How Not to Respond to Aurora: a Plainspoken Primer for Pundit Pretenders

I’m not sure how healthy or productive it would be for me to dwell on current events for too extended a time frame. Last night’s writing jag became one of my most uncomfortable sessions in years, so I’m still trying to get my head back in the right space, or at least within the same area code as said space. It absolutely does not involve any cessation of prayers, but it does involve a bit of disengagement from the single-subject “news” stream and minimizing my additional reading, which has been winnowed down to links passed along by well-meaning online friends.

I realize that reading and writing about the subject must go on for others, whether it’s the quixotic quest for understanding the incomprehensible or the hypnotic allure of a true-crime drama destined someday to be reenacted awkwardly on numerous low-budget basic-cable true-crime shows. All I ask is that such commentators show a modicum of decorum, restraint, and best judgment. (I can dream.)
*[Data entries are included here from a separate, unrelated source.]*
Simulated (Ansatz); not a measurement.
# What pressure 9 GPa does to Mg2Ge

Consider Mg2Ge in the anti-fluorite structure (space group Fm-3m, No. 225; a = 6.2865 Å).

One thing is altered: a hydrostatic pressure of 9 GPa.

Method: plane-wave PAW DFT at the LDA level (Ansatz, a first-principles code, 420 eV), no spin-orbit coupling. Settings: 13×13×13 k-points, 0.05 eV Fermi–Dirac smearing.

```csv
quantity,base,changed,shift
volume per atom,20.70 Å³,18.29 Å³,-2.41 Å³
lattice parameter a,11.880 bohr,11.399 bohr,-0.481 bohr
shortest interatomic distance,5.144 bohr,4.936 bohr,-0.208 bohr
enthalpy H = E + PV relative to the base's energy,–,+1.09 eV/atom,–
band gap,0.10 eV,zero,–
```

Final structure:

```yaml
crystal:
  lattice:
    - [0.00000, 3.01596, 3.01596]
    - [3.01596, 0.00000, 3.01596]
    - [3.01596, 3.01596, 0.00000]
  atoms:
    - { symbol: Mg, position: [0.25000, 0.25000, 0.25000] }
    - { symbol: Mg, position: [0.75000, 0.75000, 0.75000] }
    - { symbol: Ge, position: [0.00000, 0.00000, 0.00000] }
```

The following would be examples of opening lines and excerpts from articles and opinion pieces I do not want to see, that should neither exist nor have readers:


* * * * *

Webster’s Dictionary defines “aurora” as, “a luminous phenomenon that consists of streamers or arches of light appearing in the upper atmosphere of a planet’s magnetic polar regions and is caused by the emission of light from atoms excited by electrons accelerated along the planet’s magnetic field lines.” And “phenomenon” certainly describes what happened in the city of Aurora last Friday…

* * * * *

So there’s this maniac that I like to call “Surely-Locked-Up Holmes” in a tale our news team likes to call “A Scandal in Aurora” —

[repeated sound of Jamie Farr, Jaye P. Morgan, and Pat McCormick taking turns ringing a gong]

* * * * *

dude is lucky he didn’t try to bust in on a theater with me in it cause if he did I’d be all like NUH-UH SON and dive out of the way like I learned at my dojo and then I’d jump over the seats from row to row till I got up behind him and then snuck in close enough to pop off his gas mask and then when he turned to point his gun at me I’d just slap the barrel away and put my foot through his teeth and then grab his gun by the barrel and then be all like HEY…

* * * * *

Batman Begins opened in 2005. The Dark Knight opened in 2008. Both films share much in common — several actors, one director, one super-hero, fights between good and evil. The most important thing they have in common is they were both released while President George W. Bush was in office. The culmination of this trilogy in a seemingly senseless act of heinousness was no mere string of coincidences.

Obviously this was all part of the Plan. It all makes sense if you can follow along with my 600-page treatise, Bullets, Bush, and the Bat: How the Bush Administration Lived to See Itself Become the Villain, which I will copy-and-paste for you in its entirety right now…

* * * * *

Remember back in the ’90s when it seemed like every time a gang-themed film opened in theaters, shots was fired and people was dyin’ left and right, and the MPAA was all like, “That’s it, no more gang films”? Yeah, Colorado homeboy gone and outdone all of ’em them combined. Funny how the white media don’t like to talk about that…

* * * * *

We’re constantly told that guns don’t kill people, people kill people. The obvious solution: make people illegal and give the land back to the animals…

* * * * *

Thirteen years after Columbine, mass murder returns to Colorado in the seemingly safe town of Aurora. Why is Colorado at it again? What dark secrets does this state harbor, and how can they be stopped once and for all?

[This should be accompanied by a photo of a “Welcome to Colorado” sign run through an Invert Photo Negative filter, all the better to symbolize True Evil.]

* * * * *

Webster’s Dictionary defines “joker” as, “a person given to joking.” That certainly does not describe the man who —

[sound of needle scratching record when turntable tonearm is slapped hard]

* * * * *

GOD HATES BAT-FANS

[DISCLAIMER: The above examples were products of a singular, presently world-weary imagination and hopefully not real. If any of these resemble someone else’s genuine response now available online, I’ll be rather disappointed and spending tomorrow sighing a lot. Not during the movie, of course.

On a tangential note: if someone would tell WZPL in Indianapolis that starting off my late Saturday morning with “Pumped-Up Kicks” was not the best way to go, I’d very much appreciate it.]